Jessie Buckley gives a knockout performance as a gallus ex-con from Glasgow with ambitions of being a country singer in Nashville in this delightful crowd-pleaser with rugged edges
Like any great country song, Wild Rose is deceptively straightforward but packs a heck of an emotional punch. It follows 23-year-old ex-con Rose-Lynn (Jessie Buckley), a country singer from Glasgow who dreams of making it big in the States. A couple of major obstacles stand in her way. First, her parole conditions means she’s tagged and under curfew, so can’t return to her old gig as the main draw at the Grand Ole Opry, Glasgow’s rough and ready country and western club inspired by the Nashville stage of the same name.

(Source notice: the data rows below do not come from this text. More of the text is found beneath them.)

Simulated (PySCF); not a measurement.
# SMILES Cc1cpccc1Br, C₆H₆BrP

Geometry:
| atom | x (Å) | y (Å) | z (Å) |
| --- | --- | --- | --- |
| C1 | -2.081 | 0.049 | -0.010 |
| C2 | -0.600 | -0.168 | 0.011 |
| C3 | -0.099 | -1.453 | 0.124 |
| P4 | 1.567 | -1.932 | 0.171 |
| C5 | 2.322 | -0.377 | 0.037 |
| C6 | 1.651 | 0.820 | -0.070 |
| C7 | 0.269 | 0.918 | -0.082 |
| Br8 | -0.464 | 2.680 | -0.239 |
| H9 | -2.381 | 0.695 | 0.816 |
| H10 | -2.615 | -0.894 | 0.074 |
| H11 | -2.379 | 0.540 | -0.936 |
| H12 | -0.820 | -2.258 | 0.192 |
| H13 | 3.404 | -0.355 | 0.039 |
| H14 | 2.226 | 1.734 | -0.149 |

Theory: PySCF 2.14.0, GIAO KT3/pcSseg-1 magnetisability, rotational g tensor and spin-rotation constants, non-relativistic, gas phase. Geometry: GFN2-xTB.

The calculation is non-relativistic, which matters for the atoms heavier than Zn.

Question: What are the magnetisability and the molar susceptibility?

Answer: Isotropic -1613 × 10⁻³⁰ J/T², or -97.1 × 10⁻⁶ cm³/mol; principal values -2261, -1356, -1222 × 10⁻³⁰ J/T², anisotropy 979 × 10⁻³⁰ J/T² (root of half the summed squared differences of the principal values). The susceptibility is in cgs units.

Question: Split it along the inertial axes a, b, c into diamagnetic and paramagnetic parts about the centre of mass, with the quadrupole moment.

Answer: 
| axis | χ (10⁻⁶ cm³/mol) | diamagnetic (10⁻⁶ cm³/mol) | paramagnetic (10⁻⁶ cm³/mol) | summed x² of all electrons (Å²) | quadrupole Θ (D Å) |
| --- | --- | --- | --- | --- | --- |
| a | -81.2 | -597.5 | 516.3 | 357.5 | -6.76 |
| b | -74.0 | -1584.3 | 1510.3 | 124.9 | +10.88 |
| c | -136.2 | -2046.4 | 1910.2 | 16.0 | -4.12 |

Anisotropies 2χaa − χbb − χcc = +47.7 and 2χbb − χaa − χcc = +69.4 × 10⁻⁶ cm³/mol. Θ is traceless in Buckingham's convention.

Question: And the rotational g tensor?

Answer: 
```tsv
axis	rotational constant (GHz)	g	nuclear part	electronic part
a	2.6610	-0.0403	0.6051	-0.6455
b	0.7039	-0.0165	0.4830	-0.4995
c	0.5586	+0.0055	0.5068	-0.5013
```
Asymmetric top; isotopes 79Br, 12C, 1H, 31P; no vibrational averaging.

Second, Rose-Lynn’s got two young kids to take care of, and her mother, Marion (Julie Walters), thinks it’s about time she started putting them ahead of her pie in the sky ambitions. “Have you no been watching telly lately?” Marion asks her daughter. “Cause I’ll tell you, there’s no shortage of folk who can sing.” Rose-Lynn does find a champion, however, in Susannah (Sophie Okonedo), a rich, kindly woman who hires Rose-Lynn as her housekeeper. A bit of a square, Susannah seems to get a vicarious thrill from Rose-Lynn’s gallus attitude as well as her burgeoning singing career and starts opening doors for her.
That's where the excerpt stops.